To address this challenge, the Caltech/Southampton team designed both an electronics chip and a photonics chip from the ground up and co-optimized them to work together. The process, from the initial idea to the final test in the lab, took four years to complete, with every design choice impacting both chips.

"We had to optimize the entire system all at the same time, which enabled achieving a superior power efficiency," Hashemi says. "These two chips are literally made for each other, integrated into one another in three dimensions."

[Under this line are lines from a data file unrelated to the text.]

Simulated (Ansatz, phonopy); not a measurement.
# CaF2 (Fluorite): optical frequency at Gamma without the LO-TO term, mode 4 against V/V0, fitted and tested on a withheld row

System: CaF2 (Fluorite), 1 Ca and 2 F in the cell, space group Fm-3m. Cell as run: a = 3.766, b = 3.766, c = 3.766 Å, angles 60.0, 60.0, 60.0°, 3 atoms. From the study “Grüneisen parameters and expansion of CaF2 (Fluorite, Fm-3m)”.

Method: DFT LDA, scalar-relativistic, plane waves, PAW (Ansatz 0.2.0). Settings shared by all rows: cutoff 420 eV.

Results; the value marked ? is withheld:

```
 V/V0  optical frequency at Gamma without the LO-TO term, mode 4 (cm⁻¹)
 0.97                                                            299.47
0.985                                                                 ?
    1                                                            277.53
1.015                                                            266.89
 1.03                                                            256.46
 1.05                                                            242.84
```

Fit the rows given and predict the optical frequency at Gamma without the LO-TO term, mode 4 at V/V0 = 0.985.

The resulting optimized interface between the two chips allows them to transmit 100 gigabits of data per second while producing just 2.4 pico-Joules per transmitted bit. This improves the electro-optical power efficiency of the transmission by a factor of 3.6 compared to the current state-of-the-art. A picojoule is one-trillionth of a Joule, which is defined as the energy released in one second by a current of 1 ampere through a resistance of 1 ohm—or about 0.24 calories.

"As the world becomes more and more connected, and every device generates more data, it is exciting to show that we can achieve such high data rates while burning a fraction of power compared to the traditional techniques," says Emami.

The paper is titled "A 100Gb/s PAM4 Optical Transmitter in A 3D-Integrated SiPh-CMOS Platform Using Segmented MOSCAP Modulators." Co-authors include Caltech graduate student Minwo Wang (MS '18) as well as Weiwei Zhang, David J. Thomson, Martin Ebert, Li Ke, and Graham T. Reed of the University of Southampton. This research was funded by Rockley Photonics and the U.K. Engineering and Physical Sciences Research Council.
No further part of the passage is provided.